Yes, words are extremely important and necessary, especially when you are creating a submission (even a small package one). Underwriters need detailed information about the nature of a risk, from the description of business operations, to the construction of the walls, to the neighbouring structures and tenants. 

But, brokers aren't really known for being verbose with the written word, especially when it comes to their submissions. And that's okay - you're not Shakespeare, and your underwriters are not looking for the next Pulitzer Prize. But they are looking for you to create a compelling story about the nature of a risk.

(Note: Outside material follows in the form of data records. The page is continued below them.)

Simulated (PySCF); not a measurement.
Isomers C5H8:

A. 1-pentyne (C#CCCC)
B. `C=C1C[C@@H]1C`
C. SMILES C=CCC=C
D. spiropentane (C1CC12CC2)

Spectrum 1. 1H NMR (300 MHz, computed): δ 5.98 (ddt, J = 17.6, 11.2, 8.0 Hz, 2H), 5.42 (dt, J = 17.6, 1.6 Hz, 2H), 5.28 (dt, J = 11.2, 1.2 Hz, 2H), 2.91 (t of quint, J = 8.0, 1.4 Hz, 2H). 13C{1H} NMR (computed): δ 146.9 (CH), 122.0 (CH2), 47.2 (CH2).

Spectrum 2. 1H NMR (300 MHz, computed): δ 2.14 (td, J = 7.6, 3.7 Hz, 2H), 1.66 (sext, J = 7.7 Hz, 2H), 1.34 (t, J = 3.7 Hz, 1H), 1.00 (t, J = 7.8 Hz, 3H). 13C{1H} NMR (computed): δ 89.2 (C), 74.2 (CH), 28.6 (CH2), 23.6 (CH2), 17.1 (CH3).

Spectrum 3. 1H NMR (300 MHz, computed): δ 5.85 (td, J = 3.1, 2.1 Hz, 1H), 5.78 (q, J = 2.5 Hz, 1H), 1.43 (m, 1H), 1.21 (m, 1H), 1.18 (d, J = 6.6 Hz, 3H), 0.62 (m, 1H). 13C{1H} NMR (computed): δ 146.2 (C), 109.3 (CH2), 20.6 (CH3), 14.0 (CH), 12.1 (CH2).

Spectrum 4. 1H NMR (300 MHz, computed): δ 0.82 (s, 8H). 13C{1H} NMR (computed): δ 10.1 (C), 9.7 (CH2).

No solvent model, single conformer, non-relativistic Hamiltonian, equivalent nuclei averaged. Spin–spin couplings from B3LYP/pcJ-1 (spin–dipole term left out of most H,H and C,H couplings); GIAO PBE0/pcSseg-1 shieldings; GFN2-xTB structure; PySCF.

Instead, use these 5 pictures to help create submissions your underwriters will love.

1. Stock and equipment

Let's imagine you are preparing a submission for a new pizzeria that has opened up. Do they use gas ovens or a big wood burning oven? 

pizzeria_wood_oven 

2. Interior

What does the inside of the establishment look like? Are there any risks?

pizzeria_serving

3. Exterior

What does the outside of the establishment look like? Is there outdoor seating?

pizzeria_exterior

 

4. Neighbouring structures and tenants

Who is to the left and right of the insured? Is there anyone in front or behind? Are the buildings joined? Is there a water hazard?

pizzeria_venice

 

5. Multiple locations

If the insured has multiple locations, it is helpful to include pictures of each. This gives the underwriter an idea of the scope of their operations.

 

Of course, you can always submit a Request For Quote (RFQ) with no pictures. But this is boring, and doesn't help your underwriter understand the full nature of the risk. More importantly, the pictures you use in your submission can be easily put into your proposal back to the prospect.

So go ahead. Channel your inner Leibovitz or Adams or Capa. Your underwriters will love you for it.